Monday, October 02, 2006

The Worst Fear Ever

Last night, I received the kind of phone call that wrenches your gut, spins your mind into a maelstrom of what if’s, and breaks your heart into a million pieces. A friend called to see if we’d seen her 13-year-old daughter, she wasn’t home. It was past midnight.

We live on property that abuts their property. The daughter, J., used to walk over to see my daughter A. when they were in girl scouts together. The state police and the father and older brother were out searching; the mother was calling everyone she could think of who might have seen J.

As a mother of three daughters, I know that fear. It’s a heart-stopping surreal fear for someone you love more than life itself, and when you don’t know where they are, or what’s happening to them, life as we know it goes into something resembling an Escher painting more than life as before.

This is the kind of situation that challenges us to our very highest self. How do we continue to function without dissolving into constant puddles of tears? How do we not let our fears take over our mind, filling it with negativity and drawing to us the worst of our fears? How can we continue to picture a child returning healthy and safe, when we don’t know where she is, what’s happening to her?

Please join me in envisioning J. safe at home, surrounded by a loving family. And go find your children, hug them, tell them you love them, and surround yourself and your family with visions of safety and joy.

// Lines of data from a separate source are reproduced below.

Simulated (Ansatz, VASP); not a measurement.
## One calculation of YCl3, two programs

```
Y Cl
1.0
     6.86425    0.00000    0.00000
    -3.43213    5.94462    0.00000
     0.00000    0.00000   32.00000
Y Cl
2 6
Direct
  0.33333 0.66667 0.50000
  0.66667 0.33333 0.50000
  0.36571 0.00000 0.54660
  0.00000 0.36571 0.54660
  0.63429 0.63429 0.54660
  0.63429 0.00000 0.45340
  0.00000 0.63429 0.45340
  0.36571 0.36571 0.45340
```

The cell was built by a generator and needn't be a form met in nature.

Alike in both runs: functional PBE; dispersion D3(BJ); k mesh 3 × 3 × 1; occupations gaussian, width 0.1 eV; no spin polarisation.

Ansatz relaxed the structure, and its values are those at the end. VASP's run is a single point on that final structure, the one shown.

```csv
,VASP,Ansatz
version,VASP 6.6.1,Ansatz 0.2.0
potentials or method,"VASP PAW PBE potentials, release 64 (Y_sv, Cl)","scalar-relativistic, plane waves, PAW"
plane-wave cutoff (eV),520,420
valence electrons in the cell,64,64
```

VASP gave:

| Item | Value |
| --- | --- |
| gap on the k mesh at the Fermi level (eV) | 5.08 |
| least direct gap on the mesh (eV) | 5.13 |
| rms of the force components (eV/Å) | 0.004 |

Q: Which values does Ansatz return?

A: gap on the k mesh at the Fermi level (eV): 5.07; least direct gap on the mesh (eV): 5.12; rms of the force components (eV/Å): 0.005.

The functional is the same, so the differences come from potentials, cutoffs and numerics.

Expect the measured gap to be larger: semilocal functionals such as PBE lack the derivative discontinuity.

God, make me brave for life: oh, braver than this.
Let me straighten after pain, as a tree straightens after the rain,
Shining and lovely again.
God, make me brave for life; much braver than this.
As the blown grass lifts, let me rise
From sorrow with quiet eyes,
Knowing Thy way is wise.
God, make me brave, life brings
Such blinding things.
Help me to keep my sight;
Help me to see aright
That out of dark comes light.
~ Author Unknown

1 comment:

Robin Slaw said...

UPDATE:
J. was found in the wee hours of the morning, having walked the eight or so miles into town. The family has started counseling, and I hope will learn to grow together as a family again.